Nancy Pelosi visits Auschwitz to commemorate its 75th anniversary of liberation

The Speaker of the US House of Representative, Nancy Pelosi paid a visit to the site of the Nazi German concentration camp Auschwitz-Birkenau to commemorate the more than 1 million souls murdered behind the camp’s barbed wire during the course of the Second World War.

The Speaker was accompanied by a bipartisan Congress delegation as well as her Polish counterpart Elżbieta Witek and the Speaker of the Polish Senate, Tomasz Grodzki. Pelosi and the six congress members will leave for Israel on Wednesday to participate in the 5th World Holocaust Forum at Yad Vashem in Jerusalem.

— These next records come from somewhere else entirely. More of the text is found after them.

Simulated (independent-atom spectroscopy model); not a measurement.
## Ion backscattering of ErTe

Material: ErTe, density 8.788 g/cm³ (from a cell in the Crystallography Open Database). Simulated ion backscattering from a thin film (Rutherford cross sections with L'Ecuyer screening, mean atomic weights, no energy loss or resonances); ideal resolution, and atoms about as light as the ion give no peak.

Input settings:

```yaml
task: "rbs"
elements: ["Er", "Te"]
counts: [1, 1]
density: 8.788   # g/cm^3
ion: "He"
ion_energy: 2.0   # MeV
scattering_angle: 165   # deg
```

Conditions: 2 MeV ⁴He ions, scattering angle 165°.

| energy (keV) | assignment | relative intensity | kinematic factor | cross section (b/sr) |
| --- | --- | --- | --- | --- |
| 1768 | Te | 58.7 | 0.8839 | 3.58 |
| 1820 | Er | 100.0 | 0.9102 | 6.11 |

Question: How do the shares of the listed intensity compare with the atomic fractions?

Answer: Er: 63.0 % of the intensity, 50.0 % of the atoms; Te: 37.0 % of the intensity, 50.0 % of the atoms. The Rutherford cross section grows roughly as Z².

Pelosi wrote in the museum’s commemoration book “in the memory of every individual who was murdered in Auschwitz - may you rest in peace and may we all commit to our vow which is Never Again”.

The delegation entered the former concentration camps under the infamous gate with the sign saying “Arbeit Macht Frei”. In Block Four, the delegation saw traces of the heinous crime such as the Cyklon-B canisters which once contained the gas used to kill prisoners as well as hundreds of kilos of hair which the prisoners were forced to shave off after arrival.

In Block Five, the Americans were shown the items stolen by the Germans from the inmates, children’s clothes, eyeglasses, kitchenware and suitcases with people’s names on them. After laying flowers at the “Death Wall”, and a short conversation with the two Polish speakers, Pelosi entered Block eleven, dedicated to executions and torture.

The Speaker of the Polish Senate, Tomasz Grodzki, later wrote on twitter “It's difficult to find words describing the horror in this place of industrial killing of the innocent who had been stripped of their humanity”. He added “we must remain active so that nothing similar ever takes place again. The two speakers of the Polish parliament will also meet Nancy Pelosi for private meetings in the evening.

The German concentration camp was opened in 1940. In total, 1.1 mln people, mainly Jews but also Poles, Roma, Soviet POWs, Jehovah’s Witnesses and political dissidents from across Europe perished in the camp which was liberated by Soviet troops on January 27th 1945.